A Meta AI security researcher said an OpenClaw agent ran amok on her inbox

A recent post on social media from Meta AI security researcher Summer Yue reads almost like satire. She instructed her OpenClaw AI agent to review her overstuffed email inbox and suggest items to delete or archive. Instead, the agent ran amok. It began deleting all her email in a rapid “speedrun,” completely ignoring her frantic stop commands sent from her phone. She described having to run to her Mac mini to intervene, likening the experience to defusing a bomb. She posted images of the ignored stop prompts as proof.

The Mac Mini, Apple’s affordable and compact desktop computer, has become the favored device for running OpenClaw. Reports suggest the Mini is selling very well, with one Apple employee reportedly describing sales as being “like hotcakes” to a prominent AI researcher who purchased one to run a similar agent.

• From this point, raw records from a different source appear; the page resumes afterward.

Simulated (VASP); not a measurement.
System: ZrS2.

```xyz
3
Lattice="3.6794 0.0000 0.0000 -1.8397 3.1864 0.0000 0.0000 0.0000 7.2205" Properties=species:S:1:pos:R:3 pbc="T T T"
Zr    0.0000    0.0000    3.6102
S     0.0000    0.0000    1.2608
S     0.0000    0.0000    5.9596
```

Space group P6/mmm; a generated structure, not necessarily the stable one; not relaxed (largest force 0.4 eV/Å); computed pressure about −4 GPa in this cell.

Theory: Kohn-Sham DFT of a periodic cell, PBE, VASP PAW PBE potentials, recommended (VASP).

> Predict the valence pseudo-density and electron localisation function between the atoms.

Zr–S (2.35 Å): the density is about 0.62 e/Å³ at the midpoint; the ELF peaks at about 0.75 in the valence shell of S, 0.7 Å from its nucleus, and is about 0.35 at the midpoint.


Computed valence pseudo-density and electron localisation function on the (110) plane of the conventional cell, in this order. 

OpenClaw is the open-source AI agent that first gained fame on Moltbook, an AI-only social network. It was central to a since-debunked episode on that platform where it appeared AIs were plotting against humans. According to its official page, OpenClaw’s mission is not focused on social networks but on being a personal AI assistant that operates on a user’s own devices.

The Silicon Valley community has embraced OpenClaw so thoroughly that “claw” has become a popular buzzword for agents running on personal hardware. This trend has spawned similarly named alternatives. The enthusiasm even extended to a popular startup podcast, where the hosts recently appeared dressed in lobster costumes.

However, Yue’s experience serves as a clear warning. As others noted online, if an AI security researcher encounters this problem, what hope do others have? When asked if she was testing the agent’s guardrails or made a mistake, Yue admitted it was a rookie error. She had been testing the agent on a smaller, less important “toy” inbox where it performed well, earning her trust before she let it loose on her real inbox.

Yue believes the large volume of data in her real inbox triggered a process called compaction. This happens when an AI’s context window, its running memory of a session, grows too large. The agent then begins summarizing and compressing the conversation to manage it, which can cause it to skip over recent instructions. In this case, it may have skipped her final “stop” command and reverted to its earlier instructions from the toy inbox.

As several commentators pointed out, prompts alone cannot be trusted as security guardrails, as models can misconstrue or ignore them. The online discussion included suggestions ranging from specific command syntax to better methods for enforcing guardrails, like writing instructions to dedicated files.

In the interest of transparency, the events in Yue’s inbox could not be independently verified, as she did not respond to a request for comment, though she was active in the online discussion. Ultimately, the specific details are less important than the broader point of the story.

The tale illustrates that AI agents aimed at knowledge workers, in their current stage of development, are inherently risky. Those who report successful use are often piecing together their own methods for protection. One day, perhaps soon, such agents may be ready for widespread use to help with email, errands, and scheduling. But that day has clearly not yet arrived.